In a second embodiment, the resolution of the black frames is chosen to minimize the size of the black frames. Specifically, the black frame sequence is a reduced resolution (e.g., half resolution) that is less than the resolution of the frames in the primary and secondary streams. For example, if the resolution of the primary and/or secondary streams is at 704 pixels across, then the resolution of the black frames can be selected to be 352 pixels across.
Thus, the reduced resolution of the black frames is selected regardless of the resolutions of the two programs in transition. A sequence header and a sequence extension can be added to the black I-frame to indicate the resolution change.

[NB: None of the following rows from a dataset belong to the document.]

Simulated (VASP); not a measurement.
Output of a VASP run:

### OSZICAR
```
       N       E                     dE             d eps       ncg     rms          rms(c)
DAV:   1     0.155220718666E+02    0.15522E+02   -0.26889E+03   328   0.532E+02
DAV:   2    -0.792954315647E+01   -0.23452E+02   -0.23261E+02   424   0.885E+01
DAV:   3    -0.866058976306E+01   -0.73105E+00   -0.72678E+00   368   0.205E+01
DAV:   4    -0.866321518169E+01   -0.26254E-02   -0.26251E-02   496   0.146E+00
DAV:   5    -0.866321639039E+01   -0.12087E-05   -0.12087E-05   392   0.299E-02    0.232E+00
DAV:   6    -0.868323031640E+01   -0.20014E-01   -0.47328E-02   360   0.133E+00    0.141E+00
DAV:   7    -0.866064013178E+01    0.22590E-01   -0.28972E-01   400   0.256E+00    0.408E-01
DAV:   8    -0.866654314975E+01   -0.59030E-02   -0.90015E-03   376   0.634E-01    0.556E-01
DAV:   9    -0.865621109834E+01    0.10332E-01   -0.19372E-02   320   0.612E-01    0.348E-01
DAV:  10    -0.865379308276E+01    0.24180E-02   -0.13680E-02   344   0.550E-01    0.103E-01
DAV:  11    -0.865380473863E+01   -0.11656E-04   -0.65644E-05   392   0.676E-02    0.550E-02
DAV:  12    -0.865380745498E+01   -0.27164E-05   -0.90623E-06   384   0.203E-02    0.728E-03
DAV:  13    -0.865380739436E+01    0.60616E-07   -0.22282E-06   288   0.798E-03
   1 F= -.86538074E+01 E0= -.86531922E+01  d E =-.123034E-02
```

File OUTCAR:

In a third embodiment, the quantization level or scale of the black frames is chosen to optimize the transmission data rate. It should be noted that the decoder does not use the quantization level for black frames because the black video sequence comprises only non-coded blocks. However, as discussed above, the transcoder 118 will typically extract the quantization level and send it to the QLP 120 as a complexity measure. Since each black frame requires only a small number of bits to carry the information within the black frame, the QLP may attempt to severely change the transmission data rate when the QLP encounters such black frames. In other words, the QLP may properly detect the low complexity of the black frames and attempts to set a lower target frame rate for the black frame and also reduces the transmission data rate. Unfortunately, setting a lower target frame size for a black frame is inappropriate because the black frame comprises only non-coded blocks, i.e., the transcoder 118 will be unable to meet a lower target frame size selected for the black frame by the QLP 120. Furthermore, changing the transmission data rate too low may affect the transmission of the spliced stream when the black fame sequence ends. Thus, in one embodiment, a quantization scale is selected at a level, e.g., a value of 20 in one instance, for the black frame such that an optimal transmission data rate is maintained to support the transition from the black frames to the primary program. It should be noted that the selected value for the quantization scale is application specific and is not limited to the value 20.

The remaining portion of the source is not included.